Originally Posted by
Hoopdriver
I've used DT, Wheelsmith, Alpine, Sapim, and a few others. No significant difference that I can detect. More important that you use enough of them (I'm not a fan of low spoke count wheels).
Beefy elbows make sense; however since all of my spoke breakages were at the nipple, I wonder if the WF blogger is relying on engineering advantage instead of real life benefit. I have a set of wheels that were built with 1.8-1.5-1.8 DB spokes and I have to admit that I would have liked for the elbows to fit a bit better in the flange holes. Nevertheless, these wheels (36 spokes in 4 cross lacing) are close to 50 years old and holding up well.
Eric Hjertberg has lots of real life experience. He was the founder of Wheelsmith. Wheel Fanatyk is more than just a blog as well. And “engineering” doesn’t necessarily mean just “book learnin’”.
I link to that article because it articulates what I have found in using these spokes for over 20 years. I’ve been touting the benefits of triple butted spokes for a long time before that article came out so rather than writing it all out again, I just link to the article. But, my experience has been identical to what he writes. Spokes with stronger heads are more durable than a double butted spoke.
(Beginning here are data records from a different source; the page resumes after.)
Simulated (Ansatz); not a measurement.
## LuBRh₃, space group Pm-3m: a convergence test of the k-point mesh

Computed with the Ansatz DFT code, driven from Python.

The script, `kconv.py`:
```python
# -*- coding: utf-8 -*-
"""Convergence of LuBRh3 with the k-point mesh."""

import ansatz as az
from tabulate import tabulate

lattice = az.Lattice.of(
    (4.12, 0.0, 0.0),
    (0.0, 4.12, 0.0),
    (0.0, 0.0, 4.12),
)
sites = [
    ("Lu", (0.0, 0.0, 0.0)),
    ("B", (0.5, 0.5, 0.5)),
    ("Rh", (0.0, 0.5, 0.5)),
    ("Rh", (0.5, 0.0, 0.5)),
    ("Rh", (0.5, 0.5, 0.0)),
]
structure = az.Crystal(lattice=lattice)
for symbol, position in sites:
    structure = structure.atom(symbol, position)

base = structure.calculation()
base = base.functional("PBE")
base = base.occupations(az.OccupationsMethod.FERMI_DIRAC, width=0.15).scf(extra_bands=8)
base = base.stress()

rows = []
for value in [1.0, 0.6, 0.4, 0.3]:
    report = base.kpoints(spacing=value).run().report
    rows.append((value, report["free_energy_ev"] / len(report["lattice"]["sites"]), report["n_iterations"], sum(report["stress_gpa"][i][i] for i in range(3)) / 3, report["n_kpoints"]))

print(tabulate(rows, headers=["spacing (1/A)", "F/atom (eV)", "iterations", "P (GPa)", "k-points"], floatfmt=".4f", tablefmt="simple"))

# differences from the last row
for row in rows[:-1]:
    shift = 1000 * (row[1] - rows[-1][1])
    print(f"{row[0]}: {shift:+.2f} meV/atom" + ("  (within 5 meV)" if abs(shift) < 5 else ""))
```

Pillar actually has measured the differences and published the results. You’ll need to look at each of the different spokes on their product page, they give the breaking strength of the spokes. There are slight differences between Pillar and DT Alpine III in terms of dimensions but if you look at the charts for the Pillar spoke with 2.3mm heads (like the Alpine), they break at 3900 newtons compared to about 2900 N for the 2.0mm double butted spoke. The strength difference is quite obvious.
I cannot recall having had a single failure of one of my wheels at the spoke. I’ve broken some spokes at the nipple on old wheels at my local co-op but those are usual quite corroded.